The Chinese Academy of Sciences (CAS) reported to the State Council recently, urging the large-scale high-speed railway construction projects in China to be re-evaluated. The CAS worries that China may not be able to afford such a large-scale construction of high-speed rail, and such a large scale high-speed rail network may not be practical.  

Chinese Academy of Sciences: High-Speed Rail Construction Unsustainable

Wuhan - Guangzhou High-speed Train

High-speed rail train runs at over 250 km per hour, about twice the normal speed of a regular train. Under the current plan, the central government has approved to build, by 2020, 16,000 km of high speed rail providing access to about 90% of the Chinese population. Some local media have reported recently that the recently enabled Wuhan - Guangzhou high-speed rail is currently running an average daily attendance of less than half capacity, while the newly opened Shanghai-Hangzhou high-speed rail attendance is even lower. The main reason for the high-speed rail low attendance is that fares are too high; the high-speed railway ticket prices are usually double or higher than normal train fares. 

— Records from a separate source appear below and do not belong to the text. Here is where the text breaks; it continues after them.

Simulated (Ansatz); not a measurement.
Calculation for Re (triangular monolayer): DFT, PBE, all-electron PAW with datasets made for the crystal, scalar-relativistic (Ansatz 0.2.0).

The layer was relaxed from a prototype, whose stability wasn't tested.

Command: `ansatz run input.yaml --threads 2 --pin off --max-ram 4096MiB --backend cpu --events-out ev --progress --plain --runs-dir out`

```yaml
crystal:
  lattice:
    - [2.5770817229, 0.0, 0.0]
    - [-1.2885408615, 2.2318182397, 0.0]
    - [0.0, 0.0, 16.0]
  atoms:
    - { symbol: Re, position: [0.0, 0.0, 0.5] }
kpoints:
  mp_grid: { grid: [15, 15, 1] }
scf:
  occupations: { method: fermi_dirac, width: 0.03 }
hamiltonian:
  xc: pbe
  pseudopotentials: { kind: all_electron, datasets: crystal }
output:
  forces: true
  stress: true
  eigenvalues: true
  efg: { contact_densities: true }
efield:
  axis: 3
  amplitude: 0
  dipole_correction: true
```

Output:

The report submitted by the Chinese Academy of Sciences said China's high-speed rail construction has caused debt that has already reached unsustainable levels

When you're in China, it's easy to get caught up in the constant extolling of the benefits of (modified) central planning,  After all, the Shanghai-Hangzhou train, which I rode, is awesome, and it's certainly true that the market probably wouldn't have provided it.  The Chinese argue that the new high speed rail network is critical not merely to move the population around, but to free up the existing railbed for more freight traffic.

On the other hand, there are great dangers to being able to point at an infrastructure problem like this and say: "Make it so."  We interviewed someone at the rail ministry, and initially I was going to ask him the normal financial questions you ask someone planning a major capital expansion in the United States: capital costs, cost-effectiveness, and so forth.  The answers are more often than not the fever dreams of the most optimistic consultant they could find, but at least there is some tether to reality: the head of the agency doesn't actually want to be fired because his budget overruns just ate the money allocated for children's health care.

In China, I was stumped as to how you'd even ask that question. These projects don't have to go to the market for loans; the government directs the state-owned banks to lend to them, at interest rates decided by the state.  There's no opportunity cost to the money, since it's not like the rail ministry would otherwise be building a chain of noodle shops.  And the ridership projections are vetted by the same people who want to build 16,000 km of high-speed rail.

Prices are really useful.  But in whole large sectors of the Chinese economy, particularly the  banking sector, the government sets those prices.  This means huge information loss, and the concomitant possibility that there is a vast misallocation of resources.

Don't those things happen in markets?  Hell yes:  witness the housing bubble.  On the other hand, witness East Germany.  To get a really catastrophic misallocation of resources, it seems to take a government; corporations can only screw things up on an artisinal scale.  For that matter, it's worth noting that our government has spent the last seven decades trying to keep the price of housing low, and that much of that intervention, such as the creation of mortgage securitization, ultimately significantly contributed to the crisis.

It's worth remembering that at the time they were built, all those useless houses looked like prosperity.  So too, massive mispricing in China may look pretty sweet--unless a hiccup suddenly leaves the government with a hell of an expensive white elephant.  Or lots of them. As anyone who has contemplated purchasing a luxury car will know, just because something is really awesome, doesn't mean it's a good idea, economically speaking.  Buying without knowing the price is dangerous no matter where you are.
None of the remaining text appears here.